The Army of Northern Virginia was the primary military force of the Confederate States of America in the Eastern Theater of the American Civil War, and was the largest Confederate field army in any theater. Established in 1861, it is most closely identified with its third and last commander, General Robert E. Lee. Under Lee, the ANV participated in some of the most famous and most critical battles of the war. It was disbanded in April 1865, after Lee surrendered to U.S. General Ulysses S. Grant.
Army of Northern Virginia in The Guns of the South Edit
In 1864, The Army of Northern Virginia were supplied with, and trained in the use of, AK-47s by Andries Rhoodie, one of the time-traveling Rivington Men. Despite the poor state of the C.S. cause in general, the advanced weaponry more than made up the superior numbers of the North. The Army invaded the North, eventually taking Washington City and the White House. Once President Abraham Lincoln capitulated, the C.S. was recognized by Great Britain, and became independent.
Army of Northern Virginia in Southern Victory Edit
The Army of Northern Virginia under Lee defeated and destroyed George McClellan's Union Army of the Potomac at Camp Hill, Pennsylvania. It then advanced on Philadelphia and forced the Union out of the war.
In the Great War, the ANV took Washington, DC then fought its way north into Maryland and Pennsylvania, coming within aeroplane range of Philadelphia before being driven back. Jake Featherston, Clarence Potter, and Jeb Stuart III all served with the army at this time.

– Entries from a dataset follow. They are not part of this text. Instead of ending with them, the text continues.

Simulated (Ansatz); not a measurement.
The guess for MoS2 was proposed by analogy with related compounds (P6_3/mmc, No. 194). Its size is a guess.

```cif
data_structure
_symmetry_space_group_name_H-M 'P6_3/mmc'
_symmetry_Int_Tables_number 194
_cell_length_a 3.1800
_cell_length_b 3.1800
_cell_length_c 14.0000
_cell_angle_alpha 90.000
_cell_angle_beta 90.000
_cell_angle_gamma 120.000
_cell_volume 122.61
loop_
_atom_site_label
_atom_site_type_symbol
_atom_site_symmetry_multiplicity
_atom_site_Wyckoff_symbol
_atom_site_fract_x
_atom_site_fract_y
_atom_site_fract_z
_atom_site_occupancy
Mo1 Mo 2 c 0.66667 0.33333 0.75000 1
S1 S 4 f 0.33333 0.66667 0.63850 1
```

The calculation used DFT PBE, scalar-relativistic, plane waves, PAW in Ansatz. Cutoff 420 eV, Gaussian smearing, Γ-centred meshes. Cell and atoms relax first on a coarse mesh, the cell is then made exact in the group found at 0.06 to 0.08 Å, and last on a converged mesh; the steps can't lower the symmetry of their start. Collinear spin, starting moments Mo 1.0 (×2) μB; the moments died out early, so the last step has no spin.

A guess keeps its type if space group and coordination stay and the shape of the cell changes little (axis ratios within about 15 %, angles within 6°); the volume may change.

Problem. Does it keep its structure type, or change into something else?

In 1941 the Army of Northern Virginia was commanded by General Hank Coomer. Coomer slowed Daniel MacArthur's drive into northern Virginia that year to a crawl, then, with the help of his commander of armored forces, George Patton, halted the advance altogether with the Battles of Fredericksburg the following year.
In 1943, with the Virginia front stabilized, much of the Army of Northern Virginia was transferred to George Patton's command to combat US General Irving Morrell's rapid advance that year.